Gregory Ebel: Yes. Look, I think both ourselves and Oxy are pretty darn careful on this front. If this project didn’t earn at least the returns that we get from other Liquids projects, as you say, outside the Mainline, it wouldn’t have got sanctioned. So obviously, I would even argue there’s always some policy risk, so you want to make sure you get this right. So this is very much in that wheelhouse, if not a bit better. And obviously, the tax incentive structures, we’ve got a lot more clarity on that out of the OBBB bill that came out so that we know exactly what our tax incentives are on that. And it’s got a long-term 20-, 25-year contract with offtake player. So I would say returns are at least, if not a little bit better than what we’re seeing in this world. Policy support is there where it may not be for some of the other unconventional investments. And we love our partner on this front who has very similar return type parameters.
Maurice Choy: I might just add on that.
Colin Gruending: I was just going to layer on that it’s a very selective investment. We’re going to take a crawl, walk, run approach to developing low-carbon infrastructure. I think the pace of it generally is a lot slower than most observed a few years ago. So we’re going to take a very careful and disciplined approach here, as Greg mentioned.
Maurice Choy: It’s great to hear. My — I guess, all the best to Cynthia on your retirement, and congrats to Matthew in your new role.
Cynthia Hansen: Thank you.
Matthew Akman: Thank you.
Operator: Your next question comes from the line of Theresa Chen from Barclays.

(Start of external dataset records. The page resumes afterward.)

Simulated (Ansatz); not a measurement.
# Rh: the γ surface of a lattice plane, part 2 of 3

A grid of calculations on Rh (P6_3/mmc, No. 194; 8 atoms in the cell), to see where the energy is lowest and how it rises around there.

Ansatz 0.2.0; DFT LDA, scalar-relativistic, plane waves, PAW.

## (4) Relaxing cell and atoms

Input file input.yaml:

Theresa Chen: I would also like to congratulate Cynthia on her retirement. Thank you for all your insights over the years, and I’d like to congratulate Matthew as well on his new role. Going back to the discussion around the Mainline expansion. So when it comes to resourceful solutions for moving incremental WCS barrels to the U.S. Gulf Coast, leveraging your JV system with Energy Transfer is certainly a capital-efficient approach. And as the downstream southbound capacity fills up over time, have you or would you also consider partnering with other pipelines such as topline, which also runs from the upper Mid-Continent to the Gulf Coast and currently has available capacity?
Colin Gruending: Yes, Theresa. And I think joint ventures are a big part of Enbridge’s playbook. Cynthia has got a bunch, Matthew’s got a bunch. We’ve got a bunch in our portfolio, and we’re proud to partner with basically everyone in the industry. And I think that’s going to be a part of everybody’s playbook going forward. We also partner with enterprise products on Seaway. We’ve gone from 0 barrels a day through that system to what’s going to be not far from now, 1 million barrels a day. So I think we’ve utilized joint ventures extensively. We’ve got a whole bunch of others across the system as well. So we’re open to that. I think teamwork makes the dream work here in an exciting environment.
Theresa Chen: Got it. And looking at your medium-term outlook, not asking you to front run the guidance update to come, but just looking at what’s already out there, how do you plan to align DCF per share growth with EBITDA growth over time, that 5% — given that DCF per share has recently trailed EBITDA growth, what are the key drivers in bridging the two over time?
Patrick Murray: Yes, it’s Pat. Thanks for the question. Yes, I think we have been pretty clear that the reason they kind of disconnected over the last couple of years was primarily related to cash taxes, and we see that plateauing. We’ve seen some pretty positive tax decisions made in the U.S. There’s lots of conversations about things that could happen in Canada. But generally, we just see that the cash taxes are returning to be more in line with — not having the growth that it had over the last number of years. So that’s why those two primarily converge as you move later into the decade.
Operator: Your next question comes from the line of Praneeth Satish from Wells Fargo.
Praneeth Satish: On the Egan and Moss Bluff gas storage expansions, can you break down how much of the 23 Bcf of capacity is already committed under long-term contracts versus any shorter-term contracts or merchant capacity? And then given that you’re moving forward with the expansion, I assume pricing is favorable, much higher than historical levels. But can you provide some color on the contract durations? Is it kind of in the typical 3- to 5-year range? Or are you able to get something longer in this environment? And then I guess as a follow-up to that, like how do you think about the trade-off between locking in longer storage term contracts versus keeping them shorter so you could potentially benefit from higher recontracting rates in the future?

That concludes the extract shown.